The stationary portion 31 includes a stator fixing portion 311, a stator 312, and a bearing housing 313.

The stator fixing portion 311 is fitted in a fixing hole 211 defined in the lower plate portion 21. As a result, the stator fixing portion 311 is fixed to the lower plate portion 21. The stator fixing portion 311 is arranged to extend upward from the fixing hole 211 to assume a cylindrical shape with the central axis 9 as a center thereof. The stator 312 is fixed to an outer circumferential portion of an upper portion of the stator fixing portion 311.

The stator 312 is an armature arranged to generate magnetic flux in accordance with electric drive currents supplied from an external source. The stator 312 is arranged to annularly surround the central axis 9, which extends in a vertical direction. The stator 312 includes, for example, an annular stator core defined by laminated steel sheets, and conducting wires wound around the stator core.

The bearing housing 313 is a member being cylindrical and having a closed bottom. Specifically, the bearing housing 313 includes a disk-shaped bottom portion, and a cylindrical portion arranged to extend upward from the bottom portion. The bearing housing 313 is fixed to an inner circumferential surface of the stator fixing portion 311.

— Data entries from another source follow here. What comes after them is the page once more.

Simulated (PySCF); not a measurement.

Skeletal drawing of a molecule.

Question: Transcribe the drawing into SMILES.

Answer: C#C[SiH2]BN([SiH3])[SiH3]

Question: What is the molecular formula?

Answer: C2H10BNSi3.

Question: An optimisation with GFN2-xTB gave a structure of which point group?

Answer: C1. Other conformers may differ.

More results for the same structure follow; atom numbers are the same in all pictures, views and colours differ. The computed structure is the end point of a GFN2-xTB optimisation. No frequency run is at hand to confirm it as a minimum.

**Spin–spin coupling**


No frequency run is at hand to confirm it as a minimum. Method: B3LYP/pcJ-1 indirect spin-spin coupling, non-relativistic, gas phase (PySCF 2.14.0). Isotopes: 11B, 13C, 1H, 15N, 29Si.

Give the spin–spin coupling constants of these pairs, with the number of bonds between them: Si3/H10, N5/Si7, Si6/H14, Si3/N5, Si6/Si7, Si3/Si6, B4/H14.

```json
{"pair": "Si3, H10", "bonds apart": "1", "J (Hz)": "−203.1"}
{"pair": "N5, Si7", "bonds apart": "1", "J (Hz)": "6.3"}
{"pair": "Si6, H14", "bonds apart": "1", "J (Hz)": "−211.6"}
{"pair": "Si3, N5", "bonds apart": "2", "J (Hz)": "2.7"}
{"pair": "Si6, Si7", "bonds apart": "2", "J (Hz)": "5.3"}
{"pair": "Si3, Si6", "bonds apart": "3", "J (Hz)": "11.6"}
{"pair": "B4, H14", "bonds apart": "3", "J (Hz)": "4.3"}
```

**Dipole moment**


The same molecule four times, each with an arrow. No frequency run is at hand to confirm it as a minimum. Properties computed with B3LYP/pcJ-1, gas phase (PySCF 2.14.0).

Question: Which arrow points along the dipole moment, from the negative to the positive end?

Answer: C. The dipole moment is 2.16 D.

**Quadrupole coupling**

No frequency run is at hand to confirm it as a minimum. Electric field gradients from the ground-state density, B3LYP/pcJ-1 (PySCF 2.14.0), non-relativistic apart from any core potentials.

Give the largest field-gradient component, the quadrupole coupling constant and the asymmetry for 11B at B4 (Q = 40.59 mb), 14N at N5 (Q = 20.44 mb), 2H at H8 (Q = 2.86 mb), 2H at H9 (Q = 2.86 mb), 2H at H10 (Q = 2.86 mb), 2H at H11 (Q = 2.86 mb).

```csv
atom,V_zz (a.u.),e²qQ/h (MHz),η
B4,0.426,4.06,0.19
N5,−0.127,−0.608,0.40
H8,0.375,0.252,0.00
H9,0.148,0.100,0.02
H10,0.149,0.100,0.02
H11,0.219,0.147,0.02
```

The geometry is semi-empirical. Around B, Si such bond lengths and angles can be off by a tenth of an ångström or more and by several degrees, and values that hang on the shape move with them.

The rotating portion 32 includes a shaft 321, a hub 322, a bearing member 323, and a magnet 324.

The shaft 321 is a member arranged to extend along the central axis 9. The shaft 321 according to the present preferred embodiment includes a columnar portion arranged inside of a first cylindrical portion 512, which will be described below, and arranged to extend with the central axis 3 as a center thereof, and a disk-shaped portion arranged to extend radially from a lower end portion of the columnar portion.

The hub 322 is fixed to the shaft 321. The hub 322 is made up of a hub body member 51 and a flange member 52.

The hub body member 51 includes a first top plate portion 511, the first cylindrical portion 512, a second cylindrical portion 513, and a magnet holding portion 514.

The first top plate portion 511 is a disk-shaped portion arranged to extend radially with the central axis 9 as a center thereof. The first top plate portion 511 is arranged above the stator 312. The first top plate portion 511 has a recessed portion 515 recessed from an upper surface thereof at an outer edge portion thereof.

The first cylindrical portion 512 is arranged to extend downward from the first top plate portion 511 to assume a cylindrical shape with the central axis 9 as a center thereof. The columnar portion of the shaft 321 is housed in the first cylindrical portion 512. In addition, the shaft 321 is fixed to the first cylindrical portion 512.

The second cylindrical portion 513 is arranged to extend downward from the first top plate portion 511 to assume a cylindrical shape with the central axis 9 as a center thereof. The second cylindrical portion 513 is arranged to have an inside diameter greater than an outside diameter of the first cylindrical portion 512. In other words, the second cylindrical portion 513 is arranged radially outside of the first cylindrical portion 512.

The magnet holding portion 514 is arranged to extend downward from a radially outer end of the first top plate portion 511 to assume a cylindrical shape with the central axis 9 as a center thereof. The magnet holding portion 514 is arranged radially outside of the stator 312. The magnet 324 is fixed to an inner circumferential surface of the magnet holding portion 514.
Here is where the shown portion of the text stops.